Comprehensive insurance is a must for financed vehicles, cautions WesBank


06 March 2024 – Insurance is often compared to an umbrella – you hope you won’t need it, but when you do, you are glad you have it. This applies to all types of insurance, including motor vehicle insurance.

However, some car owners who have not lodged a claim in a long time believe they don’t need car insurance, and choose to cancel their policy as a result. “That is a very unwise thing to do,” warns Lebo Gaoaketse, Head of Marketing and Communication at WesBank.

According to the South African National Roads Agency (SANRAL), there are over 800 000 motor vehicle crashes in South Africa every year, while a recent report by Tracker showed a marked increase in vehicle crimes, including hijacking and vehicle theft. Yet, according to the Automobile Association of South Africa (AA), between 65 percent and 70 percent of the estimated 12-million vehicles in the country are uninsured.

“Looking at these statistics,” says Gaoaketse, “one understands why it’s compulsory for car buyers to take out comprehensive insurance on any financed vehicle before they can take delivery of the car.”

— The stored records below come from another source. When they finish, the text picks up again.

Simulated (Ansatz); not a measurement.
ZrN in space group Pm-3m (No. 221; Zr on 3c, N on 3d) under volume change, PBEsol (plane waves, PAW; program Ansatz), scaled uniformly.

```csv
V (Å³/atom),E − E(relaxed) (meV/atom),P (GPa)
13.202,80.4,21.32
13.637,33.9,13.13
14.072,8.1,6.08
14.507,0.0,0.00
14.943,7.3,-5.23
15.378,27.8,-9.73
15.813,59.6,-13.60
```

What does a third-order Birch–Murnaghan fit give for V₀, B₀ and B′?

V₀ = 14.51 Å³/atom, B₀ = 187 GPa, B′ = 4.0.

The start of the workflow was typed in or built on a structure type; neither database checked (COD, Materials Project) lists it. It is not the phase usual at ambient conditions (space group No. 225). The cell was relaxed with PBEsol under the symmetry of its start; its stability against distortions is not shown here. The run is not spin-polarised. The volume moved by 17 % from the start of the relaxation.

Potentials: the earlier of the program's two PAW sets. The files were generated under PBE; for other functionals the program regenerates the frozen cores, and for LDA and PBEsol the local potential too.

As the name suggests, comprehensive insurance is an insurance option that covers the car against damage from collisions, fire, theft, third-party claims and other insured events. “According to the National Credit Act (NCA), a credit provider may, during the life of the credit agreement, require a customer to maintain insurance covering the loss or damage of the financed property. This affords the customer the peace of mind of knowing that the debt would be settled if the financed car is damaged or lost,” explains Gaoaketse.

There is a worrying trend, though, where car buyers cancel their car insurance soon after taking delivery of their vehicle from the dealership.

“This is very risky because in the unfortunate event that the car is involved in a crash, the person who has entered into the finance contract will be required to pay for the repairs required on the vehicle, as well as any third-party claims if there were other people involved.

“This is worse if the vehicle is damaged beyond repair or if the car gets stolen. The buyer remains liable for the settlement of their vehicle loan, and ends up paying for a vehicle they no longer have,” says Gaoaketse.

When people fall on tough economic times, it might be tempting to cancel things like insurance that might seem like an unnecessary expense. Instead of cancelling, it is best to review one’s policy to check if the premium can be adjusted downward.

“Insurers can review the insurance policy if a customer has remained claim-free for an extended period, or if their usage pattern changes, perhaps as a result of their company adopting a remote working policy. This might result in a saving that makes the cover more affordable,” advises Gaoaketse.“However, when discussing your risk profile, be completely truthful with your insurer because false information might compromise your cover when you submit a claim. Furthermore, read your policy schedule carefully to understand what is covered in your policy and what is excluded,” he concludes.